Gold: a currency, not a commodity
I'm baffled by critics of gold. Arguments that it is a shiny lump of uselessness completely miss the point. Gold has, since the earliest civilisations, played a role as a store of value, a unit of account and a medium of exchange. In other words, it's long been a currency.
In fact, it's the longest continuous form of currency our civilisation has known. Paper currency itself was invented as a way of facilitating gold payments. The modern method of using paper money unbacked by gold has just a 50 year history. It is an experiment still unfolding.
Those that say gold is useless miss the point. A currency is supposed to be useless. Currencies work not because they are useful, but because they are scarce and people believe in their value.
All currencies are therefore built on fiction. The difference between gold and paper money is that geology limits the supply of gold while all that stands in the way of limitless paper are the imaginations of central bankers and the quantity of ink.

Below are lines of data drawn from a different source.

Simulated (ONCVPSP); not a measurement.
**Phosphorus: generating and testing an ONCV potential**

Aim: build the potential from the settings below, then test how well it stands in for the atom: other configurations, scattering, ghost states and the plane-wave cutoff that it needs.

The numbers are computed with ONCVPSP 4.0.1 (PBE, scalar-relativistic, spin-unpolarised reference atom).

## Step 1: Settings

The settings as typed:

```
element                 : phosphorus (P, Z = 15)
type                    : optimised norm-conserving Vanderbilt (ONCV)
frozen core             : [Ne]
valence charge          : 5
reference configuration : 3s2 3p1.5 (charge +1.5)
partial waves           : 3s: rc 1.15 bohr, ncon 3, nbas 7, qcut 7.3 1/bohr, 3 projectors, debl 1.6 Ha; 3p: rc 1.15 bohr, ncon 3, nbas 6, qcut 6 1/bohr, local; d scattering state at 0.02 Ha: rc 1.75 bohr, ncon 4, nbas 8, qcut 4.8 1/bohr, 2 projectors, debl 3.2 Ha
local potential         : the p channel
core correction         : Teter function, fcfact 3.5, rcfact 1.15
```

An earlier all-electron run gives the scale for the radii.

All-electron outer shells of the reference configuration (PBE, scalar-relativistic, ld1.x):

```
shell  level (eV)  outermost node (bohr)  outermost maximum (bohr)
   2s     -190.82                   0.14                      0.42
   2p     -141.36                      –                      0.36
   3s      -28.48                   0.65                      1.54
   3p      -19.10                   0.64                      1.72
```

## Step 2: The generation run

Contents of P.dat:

The history of paper money does it no favours either. Everywhere it has been used, it has been abused. If you think the US Fed is any more responsible than its predecessors consider this: The US dollar retains just 5% of the purchasing power it had a century ago. The Fed's QE program may be necessary but it comes with consequences. Paper money will bear the brunt of the cost.
Critics of gold will do well to remember the counsel of Voltaire; 'all paper money eventually returns to its intrinsic value: zero'.